Oil Boom Bottleneck Costs Permian Investors $1B a Day
(Bloomberg) -- More than $1 billion a day. That’s how much value a Permian Basin pipeline crunch wiped out from the explorers most focused on the booming U.S. shale region in two weeks.
Eight of the Permian’s so-called pure-play drillers lost $15.6 billion in combined market value in the 15 days through Tuesday, as shipping constraints devour the profit they can fetch for a barrel of crude. Parsley Energy Inc. shares wilted 16 percent in that time; Diamondback Energy Inc. has been defanged, down 18 percent.
As oil prices slumped over that span, their losses were far worse than declines for other producers -- including more diversified shale drillers Occidental Petroleum Corp. and EOG Resources Inc., majors like Exxon Mobil Corp. and Chevron Corp., as well as the S&P 500 energy index. They pared those losses a bit on Thursday, along with other energy stocks, as oil rebounded.

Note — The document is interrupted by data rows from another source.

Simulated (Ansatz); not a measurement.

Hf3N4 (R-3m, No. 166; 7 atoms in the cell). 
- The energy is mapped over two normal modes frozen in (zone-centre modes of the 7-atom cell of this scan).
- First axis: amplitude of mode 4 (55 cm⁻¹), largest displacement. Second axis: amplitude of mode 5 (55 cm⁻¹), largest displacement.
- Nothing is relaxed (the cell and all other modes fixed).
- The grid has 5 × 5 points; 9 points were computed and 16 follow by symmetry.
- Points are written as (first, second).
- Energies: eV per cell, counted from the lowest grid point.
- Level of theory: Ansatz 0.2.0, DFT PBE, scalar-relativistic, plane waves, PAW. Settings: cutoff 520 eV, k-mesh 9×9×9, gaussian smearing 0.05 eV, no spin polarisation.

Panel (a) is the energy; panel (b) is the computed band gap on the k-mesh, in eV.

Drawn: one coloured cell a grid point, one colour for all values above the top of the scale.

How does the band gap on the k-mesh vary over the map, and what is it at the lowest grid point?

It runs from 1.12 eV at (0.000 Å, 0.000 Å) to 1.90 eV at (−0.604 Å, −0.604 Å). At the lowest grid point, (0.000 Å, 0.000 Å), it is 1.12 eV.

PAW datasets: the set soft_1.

Even as production soars in the Permian, dwindling pipeline space and a rail and trucking shortage have raised shipping costs, boosting the discount producers in the region take to offload their oil. The bottleneck benefits refiners who can buy cheaper crude and pipeline owners with extra space, but it’s dragging down explorers.
“You just don’t want to touch these Permian names," said Gabriele Sorbara, a Williams Capital Group analyst in New York. "They are falling off a cliff."
The group of eight explorers, which also includes Pioneer Natural Resources Co., Concho Resources Inc., Cimarex Energy Co., RSP Permian Inc., Energen Corp. and Laredo Petroleum Inc., are the most weighted to the Permian according to Bloomberg Intelligence.
Relief may not come until 2020, when new pipelines are expected to be up and running. For now, here’s a rundown of winners and losers amid the space crunch:
Being a pure-play Permian stalwart is no longer the ticket to success for energy equities.
The price of benchmark West Texas Intermediate crude fell about 10 percent in about two weeks before a slight rebound Thursday, and companies focused primarily on the Permian have been shunned. The hardest fall: Concho, which had lost $4.1 billion off its market capitalization as of Tuesday.
As of Wednesday, oil in Midland, Texas, was trading for about $19 a barrel below Brent crude, the global benchmark price.
Even Pioneer, with relatively strong finances and secure pipeline contracts, has been swept up, Williams Capital’s Sorbara said by telephone. It lost $3.2 billion in market value, or 9 percent, in the 15 days through Tuesday.
While the shortages are real, Sorbara deems much of the market selloff “overblown," since even discounted Permian crude is selling for well above where many producers set their budgets earlier this year.
Investors, though, are fleeing to the relative safety of larger names with more diverse portfolios such as Occidental, whose shares are flat over the past couple weeks. The Permian’s biggest oil producer by acreage also pumps in the Middle East and Colombia, with roughly 40 percent of its output this year based on higher international crude pricing, Capital One Securities said in an analyst note.
The company also operates pipelines and a Gulf Coast export terminal that will benefit from cheaper U.S. crude prices. “The largest companies or companies with diverse portfolios can rotate capital around,” Sorbara said. “If you’re a pure play, the only thing you can do is step on the brakes.”